Teaching English for Academic Purposes (EAP) is about more than developing students’ English language and study skills; it also involves Academic Purposes, i.e. research and scholarship. I’ve been interested for some time in ways to develop the research capability of students with an intermediate level of English proficiency (CEFR B1, IELTS 4.5). I got the opportunity to explore this further with a revision of the Heriot-Watt Foundation English programme, in which the research component is foregrounded. Students now develop their language proficiency within the context of research in their discipline. This required a fundamental rethink about how to present the research process for intermediate level language learners, going back to first principles for research.
I started by asking the Foundation students what they were curious about in their discipline and we noted that children are natural researchers because they are curious about the world. From typical questions children ask, we derived some fundamental questions about research in the disciplines:
For science and engineering
- What exists?
- How does it come to exist?
- What does it do?
For social science
- What do people think about what exists?
- Why do people behave the way they do?
We then characterised the concept of research by looking at published definitions and decided that there were four key components:
- A concept – an abstract idea that forms the basis for a piece of research
- A real world context in which to study the concept
- A problem or puzzle in the context that relates to the concept
- A question that links the concept to the problem in the context.
The research question formulates the problem in a focused way that enables it to be researched and thus to move the discipline forward. Some examples of Foundation students’ research questions:
- What is the minimum concentration of a chemical pollutant in an indoor environment required to model it accurately?
- How can Shunfeng [a Chinese logistics company] develop its third party logistics operation effectively?

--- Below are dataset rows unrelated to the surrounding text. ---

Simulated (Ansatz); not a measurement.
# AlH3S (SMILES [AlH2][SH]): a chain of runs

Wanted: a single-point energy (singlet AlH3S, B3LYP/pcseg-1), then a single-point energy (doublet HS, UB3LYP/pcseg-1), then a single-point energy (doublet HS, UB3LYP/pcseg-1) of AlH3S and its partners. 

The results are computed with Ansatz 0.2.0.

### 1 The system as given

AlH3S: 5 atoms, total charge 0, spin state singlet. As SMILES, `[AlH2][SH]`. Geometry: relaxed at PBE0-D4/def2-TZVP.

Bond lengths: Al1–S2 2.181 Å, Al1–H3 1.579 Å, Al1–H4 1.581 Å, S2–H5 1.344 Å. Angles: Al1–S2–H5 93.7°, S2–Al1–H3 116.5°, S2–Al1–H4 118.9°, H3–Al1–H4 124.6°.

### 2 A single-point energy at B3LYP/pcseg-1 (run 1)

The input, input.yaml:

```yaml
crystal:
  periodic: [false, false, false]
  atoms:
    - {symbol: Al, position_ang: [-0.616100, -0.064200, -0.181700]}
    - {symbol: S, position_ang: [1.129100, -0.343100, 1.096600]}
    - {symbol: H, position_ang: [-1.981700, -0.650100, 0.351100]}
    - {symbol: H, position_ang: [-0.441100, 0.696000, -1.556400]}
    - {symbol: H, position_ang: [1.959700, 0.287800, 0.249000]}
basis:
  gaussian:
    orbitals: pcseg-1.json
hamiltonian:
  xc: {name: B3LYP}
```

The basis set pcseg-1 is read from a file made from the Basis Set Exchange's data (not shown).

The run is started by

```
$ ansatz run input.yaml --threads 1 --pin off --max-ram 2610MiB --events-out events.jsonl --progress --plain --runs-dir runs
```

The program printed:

Foundation students can use the framework to access key ideas in complex research articles. They explore the research activity of members of their discourse community and characterize their research using the same framework. They share their findings in class discussions and complete an assessment task to profile a researcher. All the time, they are expanding their repertoire of academic vocabulary and grammar structures.
The students, all postgraduates, have found the experience to be highly motivating. Just because they have a low language proficiency does not mean they cannot grapple with complex academic concepts as long as these are presented in accessible language.
The challenge for teachers is to operate well outside their comfort zone to engage with ideas their students find motivating but they may find incomprehensible. Is it asking too much of teachers to work in this way?